Electrons caught in the act of tunnelling
We have to climb a mountain in order to conquer it. In quantum physics there is a different way: objects can reach the opposite side of a hill simply by tunnelling through it, instead of laboriously climbing over it. An international team of researchers working with Prof. Ferenc Krausz from the Max Planck Institute for Quantum Optics has now observed electrons in this tunnelling process.
This effect is responsible for the ionization of atoms under the influence of strong magnetic fields. The electrons overcome the attraction of the atomic nucleus by tunnelling through a potential wall. The scientists used ultra-short laser pulses to show discrete stages of ionization in this process, each of which lasts 100 attoseconds - a fraction of a billionth of a second. The results make a significant contribution to understanding how electrons move around in atoms and molecules.

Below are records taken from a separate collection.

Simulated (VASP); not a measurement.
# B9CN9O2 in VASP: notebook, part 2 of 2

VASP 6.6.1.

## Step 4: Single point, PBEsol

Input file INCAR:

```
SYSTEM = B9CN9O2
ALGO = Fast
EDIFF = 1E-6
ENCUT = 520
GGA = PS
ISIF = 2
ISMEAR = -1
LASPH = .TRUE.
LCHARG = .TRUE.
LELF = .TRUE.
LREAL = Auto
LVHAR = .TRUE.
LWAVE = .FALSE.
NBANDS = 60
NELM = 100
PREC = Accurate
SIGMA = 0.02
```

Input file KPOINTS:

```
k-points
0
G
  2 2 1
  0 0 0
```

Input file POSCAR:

In the same way as gravity brings a body to a halt on the floor of a valley, the nuclear force (which binds protons and neutrons to form the atomic nucleus) and the electrical force (which combines negatively charged electrons with the positively charged atomic nucleus to make an atom) hold these particles within a tiny space. This binding effect can also be depicted as a type of valley, which is also called a potential by physicists.
In the world of quantum particles, it is, to a certain extent, a normal event to tunnel through the wall surrounding the potential well. An international team of researchers working with Ferenc Krausz has now caught the electrons in the act of tunnelling through the binding potential of the atom nucleus under the influence of laser light. The physicists used the new tools provided by attosecond metrology. "For the first time, our findings confirmed in real time observation the theoretical predictions of quantum mechanics," says Ferenc Krausz, Director at the Max Planck Institute for Quantum Optics and head of the team of scientists.
The tunnelling effect can be explained by the wave behaviour of each particle. Macroscopic objects are extremely unlikely to tunnel, which is why the phenomenon has never been observed in them. In contrast, there is a significant probability that particles from the microcosmos will tunnel through areas where, according to the rules of traditional physics, they are not even supposed to be. The tunnelling effect is considered to be responsible for processes as varied as atomic nuclei decay and the switching process in electronic components. However, since it only lasts for an extremely short time, it has not yet been observed in real time.
Krausz and his colleagues have now followed this process live with the aid of two light pulses: an intense pulse of just a few wave trains of red laser light and an attosecond pulse of extreme ultraviolet light perfectly synchronized with the red pulse. The electrical field of the laser pulses periodically exerts strong forces on the electrons. When the force is at its strongest, the light force presses the potential wall downwards. For a short moment when the wave peaks, the electron has the opportunity to penetrate the barrier and escape from the atom. This opportunity only arises when the wave peaks, that is over an extremely short interval of a fraction of a femtosecond, a trillionth of a second.
There is no instrument that can directly resolve the tunnel effect. It is only possible to show the existence of the end products, the atoms, which, following the laser pulse, disintegrate into an electron and a positively charged ion. The researchers therefore had to use the trick of experimenting with neon atoms. In these, the electrons are in a closed shell, and therefore in particularly strong bonds, and resist the attempts of the laser pulse to release them from the atom. Only electrons hit by an attosecond flash of UV manage to reach the periphery of the atom and can extricate themselves from the atom by tunnelling. Therefore, the physicists can only ionize neon atoms with a red laser pulse that they have first prepared with this flash.
"With a UV pulse lasting just 250 attoseconds, which was synchronized exactly with the red laser pulse, we moved an electron at any point in time during the laser wave with attosecond precision to the periphery," explains Krausz. Step by step, the researchers shifted this point in time and measured the number of atoms ionized by the laser. This allowed them to reconstruct the chronology of the ionization process. As the theory predicted, the electrons left the atoms in the immediate vicinity of the most intense wave peaks, which can be seen clearly from the discrete stages of ionization coinciding exactly with the peaks in fig. 3 (the green line). The electrons remained at this stage for less than 400 attoseconds. Within such a short period, the electrons are released from the atom by the light energy.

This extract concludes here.